In recent months, as consumer spending has gradually shifted away from goods and toward services like vacation travel, restaurants meals, movies, concerts and sporting events, the resulting higher demand has fueled high inflation in services, too.

Some economists have held out hope that inflation might be reaching or nearing a short-term peak. Gas prices, for example, have fallen from the eye-watering $5 a gallon reached in mid-June to an average of $4.63 nationwide yesterday — still far higher than a year ago but a drop that could help slow inflation for July and possibly August.

In addition, shipping costs and commodity prices have begun to fall. Pay increases have slowed. And surveys show that Americans’ expectations for inflation over the long run have eased — a trend that often points to more moderate price increases over time.

“There may be some relief in the July numbers — commodity prices have come off the boil, at least — but we are a very, very long way from inflation normalizing, and there is no tangible sign of downward momentum,” said Eric Winograd, an economist at asset manager AB.

The breadth of the price gains shows how rising costs have seeped into nearly every corner of the economy. Grocery prices have jumped 12.2% compared with a year ago, the steepest such climb since 1979. Rents have risen 5.8%, the most since 1986. New car prices have increased 11.4% from a year earlier. And airline fares, one of the few items to post a price decline in June, are nevertheless up 34% from a year earlier.

Energy prices soared 7.5% just from May to June, accounting for nearly half the month-over-month inflation. Gas prices have skyrocketed nearly 60% compared with a year ago.
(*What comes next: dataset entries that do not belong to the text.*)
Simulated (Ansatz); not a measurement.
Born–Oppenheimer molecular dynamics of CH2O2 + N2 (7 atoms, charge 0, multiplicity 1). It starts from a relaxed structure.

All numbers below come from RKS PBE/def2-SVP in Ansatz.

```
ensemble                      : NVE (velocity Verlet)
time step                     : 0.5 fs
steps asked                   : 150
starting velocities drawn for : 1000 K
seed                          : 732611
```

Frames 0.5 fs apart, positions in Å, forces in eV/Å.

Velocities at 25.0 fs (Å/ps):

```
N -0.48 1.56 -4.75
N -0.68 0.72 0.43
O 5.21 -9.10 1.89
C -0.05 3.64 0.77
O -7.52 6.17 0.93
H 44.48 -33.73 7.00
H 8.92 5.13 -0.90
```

From May to June, the cost of dental services surged 1.9%, the biggest one-month increase since record-keeping began in 1995.

The inflation spike has diminished consumers’ confidence in the economy, sent President Joe Biden’s approval ratings tumbling and posed a major political threat to Democrats in the November congressional elections. Forty percent of adults said in a June AP-NORC poll that they thought tackling inflation should be a top government priority this year, up from just 14% who said so in December.

Inflation is surging well beyond the United States, with 71 million people pushed into poverty in the three months after Russia invaded Ukraine, which further magnified energy and food prices, the U.N. Development Program said last week.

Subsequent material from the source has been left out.